Summation of Series with Convergence Acceleration

Kenneth Haugland

5.00/5 (4 votes)

Feb 9, 2023

CPOL

11 min read

6379

How to speed up convergence of mathematical series

Download source code - 444.6 KB

Introduction

Many applications implements some calculation of a series or sequence that can have a very slow convergence rate or might require more precision than you could get from a brute force implementation. There are several candidates to choose from when implementing these acceleration techniques and I will present the most common ones in this article.

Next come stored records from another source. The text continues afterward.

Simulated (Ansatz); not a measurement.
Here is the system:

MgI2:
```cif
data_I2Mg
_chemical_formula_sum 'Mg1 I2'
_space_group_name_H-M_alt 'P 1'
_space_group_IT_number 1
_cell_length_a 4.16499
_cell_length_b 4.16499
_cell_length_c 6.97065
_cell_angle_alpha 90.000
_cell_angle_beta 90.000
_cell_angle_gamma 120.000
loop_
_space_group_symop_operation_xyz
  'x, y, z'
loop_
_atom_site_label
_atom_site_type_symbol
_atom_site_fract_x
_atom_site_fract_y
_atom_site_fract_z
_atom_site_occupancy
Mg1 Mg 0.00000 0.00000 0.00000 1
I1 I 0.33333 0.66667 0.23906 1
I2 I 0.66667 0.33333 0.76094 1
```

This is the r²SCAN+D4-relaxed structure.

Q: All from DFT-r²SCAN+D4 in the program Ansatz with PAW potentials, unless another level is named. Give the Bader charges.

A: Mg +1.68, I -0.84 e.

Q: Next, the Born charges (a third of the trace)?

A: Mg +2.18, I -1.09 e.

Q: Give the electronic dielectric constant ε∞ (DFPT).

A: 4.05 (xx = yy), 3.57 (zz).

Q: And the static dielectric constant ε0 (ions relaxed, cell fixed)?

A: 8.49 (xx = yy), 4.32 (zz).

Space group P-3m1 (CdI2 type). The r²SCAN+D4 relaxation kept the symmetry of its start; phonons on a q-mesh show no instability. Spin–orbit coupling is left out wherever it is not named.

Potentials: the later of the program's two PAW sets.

However, there is the the issue that you will not find one universal acceleration technique that will work for all sequences, which is proven mathematically. This proof is based on a property of the sequence called remanence if you are interested in looking it up for yourself. This gives you the hint of either using a mathematical test/prove before releasing it to your costumers or at least your own judgement to test the acceleration technique on the series first. And you should not expect the same magic to work universally.

Background

Assume that we have sequence or series which have the actual (theoretical) sum is $S$ but we only have the ability to calculate the approximation $S_n$ :

$S_n = \sum_{n=0}^k{a_n}$

This analysis can also be used on an infinite product:

$S_n = \Pi_{n=0}^k{a_n}$

So, describing the problem at hand in the most general way, we simply want to minimize the difference $S - S_n = e$ or if possible to eliminate the error $e$ . Estimating the form that the error function has and use this information to create a correction is called the kernel, and it is actually the only way we know of making these faster converging or more precise algorithm. If we know how the error grows after each iterative process, we can in fact use this knowledge to predict a better real value then a brute force calculation. And also, since we must guess values that lie beyond what we currently know, we call all these implementations with kernel correcting errors extrapolation methods in mathematics.

Aitken's Summation Formula

Many series that we perform summations on grows geometrical by nature, so at first it seems natural to assume that the error and the correcting kernel can be described by a formula $b \cdot q^n$. The kernel we want to use in order to try to correct and adjust the complete sum is:

$S_n \approx S + b \cdot q^n$

We assume here that $q < 1$ so that the error actually decrease for each iterative term we sum over in the original series. With the general kernel above we have 3 unknowns $S, b, q$ in the equation to solve for, which means that we need 3 equations in order to get a unique solution. The result is what is known as Aitken's formula:

$S \approx \frac{(S_{n+1} S_{n-1} - S_n^2)}{S_{n+1} - 2 S_n + S_{n-1}}$

The first discoverer of this formula seems to be the Japanese mathematician Takakazu Seki in around 1680. (He is sometimes referred to by mistake as Seki Kowa due to some spelling similarities in Japanese). It has also been discovered independently by others before the name of this way of accelerate the sequence was given to Aitken.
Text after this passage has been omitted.